Checkpoint Mechanism
1. Overview
1.1 Problem Background
Distributed data processing systems face critical challenges for fault tolerance:
- State Loss: How to preserve processing state across failures?
- Exactly-Once: How to ensure each record is processed exactly once?
- Distributed Consistency: How to create consistent snapshots across distributed tasks?
- Performance: How to checkpoint without blocking data processing?
- Recovery: How to efficiently restore state after failures?
1.2 Design Goals
SeaTunnel's checkpoint mechanism aims to:
- Guarantee Exactly-Once Semantics: Consistent state snapshots + two-phase commit
- Minimize Overhead: Asynchronous checkpoint, no data processing blocking
- Fast Recovery: Restore from latest checkpoint in seconds
- Distributed Coordination: Coordinate checkpoints across hundreds of tasks
- Pluggable Storage: Support multiple storage backends (HDFS, S3, Local, OSS)

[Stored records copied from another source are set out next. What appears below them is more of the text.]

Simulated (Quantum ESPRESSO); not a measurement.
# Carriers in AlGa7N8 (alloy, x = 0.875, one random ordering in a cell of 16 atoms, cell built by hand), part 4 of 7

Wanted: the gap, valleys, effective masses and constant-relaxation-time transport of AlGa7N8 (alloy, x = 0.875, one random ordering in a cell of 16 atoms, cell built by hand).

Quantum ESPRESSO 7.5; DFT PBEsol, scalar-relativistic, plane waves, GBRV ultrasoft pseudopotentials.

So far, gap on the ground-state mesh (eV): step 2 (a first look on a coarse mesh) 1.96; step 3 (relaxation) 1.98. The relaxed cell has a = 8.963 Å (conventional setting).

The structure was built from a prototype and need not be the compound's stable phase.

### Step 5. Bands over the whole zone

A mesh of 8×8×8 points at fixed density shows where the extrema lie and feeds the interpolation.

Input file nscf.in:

1.3 Theoretical Foundation
SeaTunnel's checkpoint is based on the Chandy-Lamport distributed snapshot algorithm:
Key Idea: Insert special markers (barriers) into data streams. When a task receives barrier:
- Snapshot its local state
- Forward barrier downstream
- Continue processing
Result: Globally consistent snapshot without pausing entire system.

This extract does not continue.